Once in a while you come across an unusual sign that makes complete sense in context but looks odd regardless
Once in a while you come across an unusual sign that makes complete sense in context but looks odd regardless

From the Great Lakes east, the border is far less clean as is the relationship across the borders. Long before Canadians and Americans, the boundaries between the Bristish and French often looked quite difference. Nevertheless, people had established various loyalties and memories to the land and their places so no straight line would have been fathomable. There is a short line along the 45th parallel above New York and Vermont but that took awhile to establish because of surveying errors.

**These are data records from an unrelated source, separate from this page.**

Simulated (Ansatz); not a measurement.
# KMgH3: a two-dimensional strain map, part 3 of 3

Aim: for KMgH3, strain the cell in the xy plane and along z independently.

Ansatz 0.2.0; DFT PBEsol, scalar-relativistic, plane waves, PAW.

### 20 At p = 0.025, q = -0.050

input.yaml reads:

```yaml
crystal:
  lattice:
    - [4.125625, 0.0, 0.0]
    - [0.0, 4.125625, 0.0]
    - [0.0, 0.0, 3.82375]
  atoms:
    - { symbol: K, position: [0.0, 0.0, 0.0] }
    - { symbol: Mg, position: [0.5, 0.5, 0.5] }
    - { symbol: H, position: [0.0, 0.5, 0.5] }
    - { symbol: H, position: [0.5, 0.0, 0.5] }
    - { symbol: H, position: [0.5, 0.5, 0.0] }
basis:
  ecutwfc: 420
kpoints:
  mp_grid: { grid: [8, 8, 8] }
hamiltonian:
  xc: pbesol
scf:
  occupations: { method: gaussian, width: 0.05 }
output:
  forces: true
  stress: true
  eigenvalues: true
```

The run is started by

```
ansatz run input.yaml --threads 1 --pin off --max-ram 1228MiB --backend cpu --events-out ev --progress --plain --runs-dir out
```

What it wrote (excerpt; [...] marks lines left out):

Anyway, looking at maps day in and out gets one thinking about the lines we draw between them and us. So inconsequential on the page, it can take days to get around them by bike.

Luscious marsh land along the St Lawrence
Luscious marsh land along the St Lawrence

Road Report: 156km
Hilly but good cycling continues along the 132. There’s a gorgeous bypass along the river starting at the provincial park outside Notre-Dame-du-Portage, an added bonus is avoiding the climb up the escarpment above the village. Out of Rivière-du-Loup the interprovincial trail is an excellent alternative to the highways heading to New Brunswick. Because it’s crushed gravel, it is a little soft on a loaded bike but you had more gentle inclines on the former railroad than the highway.

Bonus Points: 10 points if you can tell me what the reference to Ha! Ha! is. It is not St Louis of the Amusing Anecdote/Joke.